Booba ATBP: What to expect in a Joyce Bernal-directed SONA

Booba ATBP: What to expect in a Joyce Bernal-directed SONA

The goal is to make the president out to be a father figure. Is that even possible?

Joyce Bernal is directing the State Of the Nation Address (SONA) happening Monday, July 23. Her predecessor, Cannes Best Director winner Brillante Mendoza, showed us extreme close-ups, tilted angles, yet zero character development to his protagonist, President Duterte.


[READ: We watched Brillante Mendoza’s ‘Amo’ so you don’t have to]


Bernal, known for turning Booba, Mr. Suave, and Kimmy Dora into household names, is now tasked to show the President as a “father.” She has said that she aims to capture how much he loves the Philippines.

Uhm, okay. It’s an interesting choice to say the least. Less seriousness, more entertainment. Do we expect laugh tracks? Wenk wonk funny sound effects? We watched five of Joyce Bernal’s best films to see what we can expect during the SONA.

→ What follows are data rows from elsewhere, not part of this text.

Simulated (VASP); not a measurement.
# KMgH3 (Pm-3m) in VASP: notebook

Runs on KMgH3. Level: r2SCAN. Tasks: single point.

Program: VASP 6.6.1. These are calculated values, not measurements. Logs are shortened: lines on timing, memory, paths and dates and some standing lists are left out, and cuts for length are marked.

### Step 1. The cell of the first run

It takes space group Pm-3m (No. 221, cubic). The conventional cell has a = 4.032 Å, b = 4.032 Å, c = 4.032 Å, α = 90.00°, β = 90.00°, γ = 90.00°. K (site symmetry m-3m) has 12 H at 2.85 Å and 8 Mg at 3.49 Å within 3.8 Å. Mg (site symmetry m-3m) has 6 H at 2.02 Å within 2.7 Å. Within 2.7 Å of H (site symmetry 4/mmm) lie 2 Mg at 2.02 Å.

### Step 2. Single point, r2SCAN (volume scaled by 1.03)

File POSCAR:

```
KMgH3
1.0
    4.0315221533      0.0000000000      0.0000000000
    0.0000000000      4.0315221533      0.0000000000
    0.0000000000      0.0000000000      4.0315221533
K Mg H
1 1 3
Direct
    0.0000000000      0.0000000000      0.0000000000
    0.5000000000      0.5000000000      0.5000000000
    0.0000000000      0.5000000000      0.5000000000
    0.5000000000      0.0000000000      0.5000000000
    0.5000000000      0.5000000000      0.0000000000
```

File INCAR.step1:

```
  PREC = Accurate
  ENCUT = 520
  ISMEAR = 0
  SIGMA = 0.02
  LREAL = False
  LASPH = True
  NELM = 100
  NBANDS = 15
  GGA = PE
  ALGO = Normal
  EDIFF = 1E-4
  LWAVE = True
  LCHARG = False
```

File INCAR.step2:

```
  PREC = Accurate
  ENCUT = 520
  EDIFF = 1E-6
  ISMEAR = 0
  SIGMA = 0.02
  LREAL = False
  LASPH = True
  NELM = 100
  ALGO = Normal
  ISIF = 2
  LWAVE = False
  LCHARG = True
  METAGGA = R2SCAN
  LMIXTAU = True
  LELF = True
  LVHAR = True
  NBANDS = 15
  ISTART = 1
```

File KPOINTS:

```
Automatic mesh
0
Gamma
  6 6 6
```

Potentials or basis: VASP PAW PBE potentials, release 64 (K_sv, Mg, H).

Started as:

Slow motion. Soft focus. Warm lighting. A recurring theme song that’s also the movie title.

Could this be the SONA where we finally get a bokeh shot of our Dear Leader? Bernal is, after all, one of the Rom Com Queens of Philippine cinema. She has said she wants to keep the mood warm, so I expect a shot where Duterte looks longingly towards the audience, softly directing his gaze to the Chinese ambassador. He sings: “Don’t give up on us, baby.”


They will try to convince us that a lecherous pick-up artist is an adorable everyman.

Imagine that we are about to sing the national anthem: “Tumayo tayong lahat, at ilagay ang kanang kamay sa dibdib… ng katabi.” Who said it, Duterte, or Mr. Suave? The titular character in this 2003 Bernal classic is all talk and no game. He dishes advice about attracting women, but in reality freezes up around them. Kinda sounds like how our Our Dear Leader rambles about jet skiing to Benham Rise, ending the Drug War in six months, and putting drug kingpins to jail.

[READ: Lords of war: Duterte vs. Escobar]


Booba saves the day. And becomes assistant secretary to the PCOO.

At this point, I don’t even know if I’m predicting the SONA, or just showing how life imitates fiction. The difference between Booba, played to perfection by Rufa Mae Quinto, and Mocha Uson, is that only one of them is playing dumb.


We discover that Duterte is an evil twin.

In Kimmy Dora, Eugene Domingo portrays twins — the Machiavellian twin Kimmy, and the sweet but dumb Dora. Kimmy is so evil she hires Baron Geisler to kill her twin just so she can have sole control of their family business. I mean, killing innocent people to gain control over an institution? Sounds familiar. In reality, Duterte does not have a sweet and innocent twin he wants dead and stowed in a bag somewhere (as far as we know). Instead, there are just 20,000 bodies to his name — fathers, mothers, children alike.


The ghosts of Duterte’s past are waiting for Vhong Navarro to open the portal to the afterlife.

In D’Anothers, Vhong Navarro discovers that he is The One who has the key to the portal that allows ghosts in a haunted mansion to cross to the other side. He spends most of the film dithering and engaging in comedic hijinks. But eventually, he steps up and confronts his fear of ghosts to fulfill his destiny and to deliver justice to the dead. There is no Duterte in this alternate plot line. Just us, the audience, in a country haunted by its ghosts, forgetting that we hold the key to unlock the portal to another world.